Ways of Providence Ch 19



23 And Elijah [Eliyahu] took the child [yeled], and brought him down out of the chamber [aliyyah] into the house [bais], and delivered him unto his mother [em]: and Elijah [Eliyahu] said, See, thy son liveth [Look! Thy ben liveth].

24 And the woman said to Elijah [isha said to Eliyahu], Now by this I know [have da'as] that thou art a man [Ish] of Elohim, and that the word [Devar] of Yahweh in thy mouth is truth [emes].

Elijah had no power to do any of the marvels that characterised his life; but he knew the reality and the power of the living God of Israel, from whom Israel had deeply revolted. And he knew that if it were according to His will, earnest prayer might bring that power into action.

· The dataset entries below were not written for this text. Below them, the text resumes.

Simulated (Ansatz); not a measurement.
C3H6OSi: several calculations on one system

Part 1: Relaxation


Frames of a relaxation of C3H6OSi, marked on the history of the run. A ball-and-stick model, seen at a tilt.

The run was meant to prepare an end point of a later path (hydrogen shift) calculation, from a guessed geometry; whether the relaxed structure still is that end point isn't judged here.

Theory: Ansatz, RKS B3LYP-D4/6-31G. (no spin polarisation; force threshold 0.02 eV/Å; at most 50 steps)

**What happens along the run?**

He was there closeted with a helpless corpse, which was no more able than he to restore life. But Yahweh could restore life. And Elijah could and did ask. And having asked, he stretched himself three times on the dead lad. The spirit of Yahweh rested on Elijah, by which only, was he a prophet; and it might be Elijah's view that the spirit of Yahweh in him, thus brought into physical contact with the lifeless mechanism of the once living lad, might help the result desired if it should prove in harmony with Yahweh's will in the case.

It is the universal lesson of the word of truth-(as exhibited in The Ways of Providence)-that the children of God must work with God in the attainment of the objects of their desire. Doubtless in this spirit, Elijah stretched himself three times on the dead body; Elijah's endeavours would have been in vain had Yahweh's pleasure not concurred with his prayer.